Want to know why so many Americans are in a foul mood? It’s not Ebola or Obamacare — it’s the economy. More specifically, it’s the fact that the average pay of the American worker is $508 less than it was in 2007, before the Great Recession, according to an analysis by Pulitzer Prize-winning journalist David Cay Johnston.
Less than two weeks before the midterm election, there’s no doubt that the populace is angry and disenchanted, wondering if their country, their lives and their paychecks will continue a downward spiral with no end in sight. Much of the blame and the rage has been directed at President Barack Obama, but as Johnston shows in an important piece on Al Jazeera America, there is plenty of blame that also should be directed at the greed of corporate America and the unwillingness of Congress to invest in jobs through such initiatives like rebuilding the infrastructure and building up the education system, which would lift wages across the economy as corporate America would see profits rise and do more hiring.
Johnston used just-released data from the Social Security Administration to show why the public’s purchasing power has eroded, along with their confidence in Washington and corporate America to have their backs. The average American pay for 2013 was $43,041, which was $79 lower than the previous year and $508 lower than in 2007.
The government divides the average pay of workers into 60 different levels, ranging from $1 to $50 million. Johnston reports that the average pay declined in 59 of the 60 levels. The only group whose wages didn’t fall was people making over $50 million a year. The average pay of that group increased by $12.8 million, to $111.7 million, but their numbers decreased — from 166 people in 2012 to 110 people last year, which is a decrease of a third.
The SSA data showed there were 2.1 million more people working in 2013 than in 2012, which was close to the 2.4 million increase in the population, a positive trend. But over the last 13 years, the number of people working increased by 5.7 percent while the population increased by 12 percent. So although the unemployment rate dropped below 6 percent in September for the first time in six years as the economy added 248,000 jobs, there is still a serious job shortage in the country. That results in increased competition for jobs, decreasing wages and discouraging many people from even looking.

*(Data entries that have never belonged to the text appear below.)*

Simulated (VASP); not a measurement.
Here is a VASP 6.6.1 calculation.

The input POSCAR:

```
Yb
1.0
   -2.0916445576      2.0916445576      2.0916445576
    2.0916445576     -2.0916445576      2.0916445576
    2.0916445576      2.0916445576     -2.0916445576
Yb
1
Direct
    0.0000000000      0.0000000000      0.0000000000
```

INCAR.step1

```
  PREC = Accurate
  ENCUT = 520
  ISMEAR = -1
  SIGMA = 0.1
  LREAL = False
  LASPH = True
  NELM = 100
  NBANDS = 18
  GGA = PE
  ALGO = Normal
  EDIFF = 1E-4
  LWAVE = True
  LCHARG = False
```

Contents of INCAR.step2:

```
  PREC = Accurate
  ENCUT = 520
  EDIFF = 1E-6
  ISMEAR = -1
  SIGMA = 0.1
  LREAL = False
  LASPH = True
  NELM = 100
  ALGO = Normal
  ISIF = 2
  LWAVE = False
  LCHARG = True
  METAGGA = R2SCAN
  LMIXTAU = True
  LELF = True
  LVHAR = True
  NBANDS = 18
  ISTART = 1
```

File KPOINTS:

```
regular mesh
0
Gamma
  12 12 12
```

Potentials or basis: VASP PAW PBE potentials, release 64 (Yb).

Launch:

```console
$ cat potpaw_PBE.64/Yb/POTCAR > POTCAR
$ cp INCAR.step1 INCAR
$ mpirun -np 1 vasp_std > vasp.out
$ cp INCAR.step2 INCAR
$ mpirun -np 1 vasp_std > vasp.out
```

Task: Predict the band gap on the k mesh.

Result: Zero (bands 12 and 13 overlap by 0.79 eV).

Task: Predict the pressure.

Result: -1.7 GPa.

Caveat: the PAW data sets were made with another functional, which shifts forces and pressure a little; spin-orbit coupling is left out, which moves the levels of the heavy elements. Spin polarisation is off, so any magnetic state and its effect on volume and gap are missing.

Johnston attributes the recent decline in corporate profits to the overall decline in the purchasing power of Americans. Simply put, when people make less money, they spend less money. So that lowers corporate profits, thus lowering wages and hiring — and revving up a vicious cycle.
“Better pay and more jobs would help remedy this, but congressional gridlock is holding back economic reforms as a minority of lawmakers blocks government investments that fuel economic growth — especially investments in basic research, education and infrastructure,” Johnston writes.
He also points out that the decline in unions in this country has lowered pay.
“While the United States’ major economic competitors Europe, Japan and Canada are heavily unionized, only about 1 in 15 American private sector workers is a member of a union,” Johnston says. “Employers are in such a powerful position at this point that it may be misleading to speak of a job market in the traditional sense of an open, competitive marketplace for labor. Instead we have created a one-sided market with take-it-or-leave-it pay for the vast majority of workers who lack unique talents.”
How is the pay of Americans distributed across the spectrum? Nearly two-fifths of jobs pay less than $20,000, almost three-fourths pay under $50,000, and 99 percent pay under $250,000.
For those Americans making $1 million to $50 million, the number of jobs dropped from 119,200 in 2012 to 113,000 last year, meaning about 1 in 20 such jobs vanished. The average pay in that group fell by $118,000 to an average of $2.3 million.
“We can do better than this,” writes Johnston, also a bestselling author. “We can elect leaders who favor broad prosperity through time-tested principles that encourage investment in economically productive activities rather than in financial speculation and unproductive assets such as mansions and yachts, that favor domestic jobs rather than offshoring, that restore bargaining power to workers and that recommend major new public investments that will make the economy more efficient and expand the knowledge base from which wealth creation springs.”